I had a general roundup today of all the Ukrainian delegates that are available and listened once again to what they had to say. I urged them, as instructed, to compose their differences, to combine to secure what they all or nearly all want to see, a greater and an independent Ukraine on both banks of the Dnieper. Again they spoke at length of their past glories, of the Cossack republic, of their hard-riding ancestors who formed a living bulwark against the Tartar horde, of the Rus-Kiev state, so long the valiant outpost of Christian civilization. They denounced with equal bitterness the Russians and the Germans and the Poles.

"The Russians seek to destroy our belief in God, and the Germans try to rob us of our language, which is the voice of our souls, and take away our farms. We can trust no one, and yet, can we stand alone? Ukrainia must be reestablished but how? Our democratic friends are far away, and the predatory people who want our grain and oil are very near. The Allies, thanks to America, have won the war; but will they win the peace?"

One of the delegates from Pennsylvania says he has bad news from home. He is advised that people beyond the Atlantic are saying:

"Bring our boys home and let us leave Europe to its own devices."

Then a delegate from Galicia reveals that the Lenin program, "peace, bread, and land," has a strong appeal to his people who have suffered an imposed serfdom for generations.

"But can we trust the new Russian?" he asks. "Is he very different from the old Russian? Has the leopard changed his spots?" And who can answer that?

Then the Germans are discussed. They, at least, have not concealed their purpose. They covet the Ukraine as a war granary which would help them to regain the position they have just lost. All agree that the selfish purpose of the Germans is plain.

Again another delegate voices the familiar lament:

"America is so far away and we cannot stand alone." Then he makes a very intelligent analysis of the changes that have come over and so completely transformed the military scene:

"In America, the embattled farmers achieved freedom; they fought behind hedges and trees. At Yorktown and at New Orleans they met and defeated guard regiments, the trained soldiers of Europe; but today that is impossible. The farmer with such weapons as he now possesses cannot with any hope of success stand up against the trained soldier with modern equipment. We tried it against the Germans and we tried it against the Russians. The result has been the slaughter of our sons. And so we are forced to ask: 'Will the world stand by and see forty million liberty-loving people trodden under foot by despots whose purpose is to enslave the democracies all of them?"
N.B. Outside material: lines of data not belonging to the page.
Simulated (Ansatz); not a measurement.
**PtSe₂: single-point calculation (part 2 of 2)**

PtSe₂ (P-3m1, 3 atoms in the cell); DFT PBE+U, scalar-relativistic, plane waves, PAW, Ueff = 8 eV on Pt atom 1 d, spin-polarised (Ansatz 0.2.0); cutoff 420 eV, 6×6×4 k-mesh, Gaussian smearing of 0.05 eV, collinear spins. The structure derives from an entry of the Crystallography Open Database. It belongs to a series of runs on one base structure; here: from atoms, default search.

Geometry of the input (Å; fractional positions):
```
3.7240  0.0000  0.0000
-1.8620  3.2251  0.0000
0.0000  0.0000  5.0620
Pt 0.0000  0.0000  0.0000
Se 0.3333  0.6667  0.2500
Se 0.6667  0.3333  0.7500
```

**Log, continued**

After everyone has spoken, I have my say, as per instructions:

"You must place your trust in the League of Nations, which is being fashioned now by the forward-looking peoples. Its purpose is collective security and freedom for all. It will be vigilant and always ready to smash the land-grabbers. It will be watchful and ready to curb any movement that threatens the peace of the world. It has been created for that very purpose."

"I suppose it is our best bet," said the Ukrainian delegate from Pittsburgh none too enthusiastically.

All the delegates nodded and silently filed out. I am sorry for the Ukrainians. After all, the Covenant is an untested experiment and the sealed book of the future may have surprises for all of us. America is far away and there are many among us who would like to withdraw still farther into our transatlantic shell. Today as so often before it is only too apparent that the President's "clearly distinguishable frontiers of nationality" is a pipe-dream. And, as my chief well says, "When you change a boundary line, look out for squalls!"

May 8, 1919

One of his henchmen came in this afternoon and whispered that Petliura, the great partisan who had perplexed us all by fighting under so many flags and on so many opposing fronts, had, after escaping many dangers by land and sea, reached Paris and naturally was most anxious to get in touch with the Colonel. "But there is difficulty," he explained. "There are many assassins wandering along the boulevards of Paris and many of these misguided men would not hesitate to shoot our noble leader on sight. In these circumstances, wisely I think, we have decided that he must not leave his hideout. Could you not visit him there and pave the way to a meeting with your chief, waiving the protocol and all those obstacles to fruitful intercourse?"

There was nothing I would have liked better, and perhaps personal contact would have cleared up many obscure points in the Ukrainian situation; but as in duty bound I consulted my chief, and he vetoed the adventure, although he admitted that to him also it had many attractions. "Perhaps he will give us the key word to the enigma that has for so long evaded our researches," I suggested. But the Colonel was adamant; he argued that these Cossack assassins are not sharpshooters; you might get in the line of fire. No! This invitation you just pass up - and I did so, regretfully I admit.

[1921. For months Petliura remained in his hideout, and the asassins must have been discouraged; but they hung on, and two years later a young Ukrainian Jew came up behind him on the Boule' Mich and shot him in the back. He had the very German name of Schwartzrod.

For many months after our failure to tackle the Ukrainian problem in Versailles, anarchy reigned throughout the Cossack lands. The murders and the other atrocities that persisted throughout 1919 and the first months of 1920 are said to have been without a parallel even this unfortunate country until you reach back to the Cossack uprisings of the seventeenth century. By all accounts this rich and lovely land was again drenched with the blood of its children and of invaders. Everyone was engaged in putting to death anyone they could lay their hands on. The so-called Whites went in for rather normal hangings, the Bolsheviki showed a decided preference for firing squads, and the peasants used their short, sharp knives very effectively on all invaders. The so-called Peace of Riga, celebrated in October, 1920, put an end to the anarchic conditions which had so long prevailed. For the most part the peasants were rescued from their Polish landlords, and outside of Galicia, at least, they settled as a Soviet state closely affiliated with Moscow. It is clearly temporary solution; but it is better, much better, than the anarchy it has so long prevailed.]